If you are looking for a tree suitable for a xeriscape landscape, one with ornamental attributes which also fulfills a valuable niche for wildlife, look no further than the Chinese pistache tree. If this piques your interest, read on for additional Chinese pistache facts and care of Chinese pistache.
Chinese Pistache Facts
The Chinese pistache tree is, as mentioned, a notable ornamental tree, especially during the fall season when the normally dark green foliage changes to a dramatic profusion of orange and red leaves. An excellent shade tree with a broad canopy, Chinese pistache will attain heights of between 30-60 feet (9-18 m.). A deciduous tree, the one foot (30 cm.) long pinnate leaves consist of between 10-16 leaflets. These leaves are mildly aromatic when bruised.
Pistacia chinensis, as the name suggests, is related to the pistachio; however, it does not produce nuts. Instead, if a male Chinese pistache tree is present, the female trees bloom in April with inconspicuous green blossoms that develop into clumps of brilliant red berries in the fall, changing to a blue-purple hue in the winter.
While the berries are inedible for human consumption, the birds go nuts for them. Keep in mind that the bright colored berries will drop and may stain or create a slippery walkway. If this is a concern, consider planting P. chinensis ‘Keith Davey,’ a fruitless male clone.
Native to China, Taiwan and the Philippines, Chinese pistache grows at a moderate pace (13-24 inches (33-61 cm.) per year) and is relatively long lived. It is also tolerant of many soil types as well as being drought tolerant with roots that grow deep into the soil. The bark of growing Chinese pistache is grayish-brown and, if peeled from the tree, reveals a shocking salmon pink interior.
So what are some landscape uses for Chinese pistache trees?
Chinese Pistache Uses
Chinese pistache is not a fussy tree. It can be grown in USDA zones 6-9 in a variety of soils as long as the soil is well draining. It is a sturdy tree with deep roots that make it an ideal specimen for near patios and sidewalks. It is heat and drought tolerant and winter hardy to 20 degrees F. (-6 C.) as well as relatively pest and fire resistant.

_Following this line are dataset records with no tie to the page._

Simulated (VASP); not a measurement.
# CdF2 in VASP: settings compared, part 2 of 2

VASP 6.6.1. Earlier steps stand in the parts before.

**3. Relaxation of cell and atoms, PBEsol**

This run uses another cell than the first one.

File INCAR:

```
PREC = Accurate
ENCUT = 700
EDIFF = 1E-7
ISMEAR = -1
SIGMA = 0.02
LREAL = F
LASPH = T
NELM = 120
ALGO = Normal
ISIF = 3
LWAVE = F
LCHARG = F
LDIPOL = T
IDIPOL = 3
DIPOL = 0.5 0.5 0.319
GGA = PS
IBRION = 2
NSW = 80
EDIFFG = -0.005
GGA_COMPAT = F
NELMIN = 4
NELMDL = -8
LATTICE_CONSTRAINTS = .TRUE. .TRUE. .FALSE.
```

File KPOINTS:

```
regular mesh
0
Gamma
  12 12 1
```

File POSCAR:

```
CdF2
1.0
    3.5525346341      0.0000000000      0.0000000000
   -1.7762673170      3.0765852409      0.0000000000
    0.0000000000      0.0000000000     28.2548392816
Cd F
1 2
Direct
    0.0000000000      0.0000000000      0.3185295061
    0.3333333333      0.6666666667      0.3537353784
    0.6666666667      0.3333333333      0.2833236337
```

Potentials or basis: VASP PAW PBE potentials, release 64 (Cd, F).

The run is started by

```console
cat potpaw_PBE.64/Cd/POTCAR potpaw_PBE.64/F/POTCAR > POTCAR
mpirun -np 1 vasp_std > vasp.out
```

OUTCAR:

Use Chinese pistache anywhere you would like to add a shade addition to the landscape with the bonus of an opulent fall appearance. This member of the Anacardiaceae family also makes a lovely container specimen for the patio or garden.
Care of Chinese Pistache
The Chinese pistache is a sun lover and should be situated in an area of at least 6 hours of direct, unfiltered sunlight per day. As mentioned, Chinese pistache isn’t picky about the soil it’s grown in as long as it drains well. Choose a site of not only plenty of sun, but with fertile soil deep enough to accommodate the long taproots and at least 15 feet (4.5 m.) away from nearby structures to account for their growing canopies.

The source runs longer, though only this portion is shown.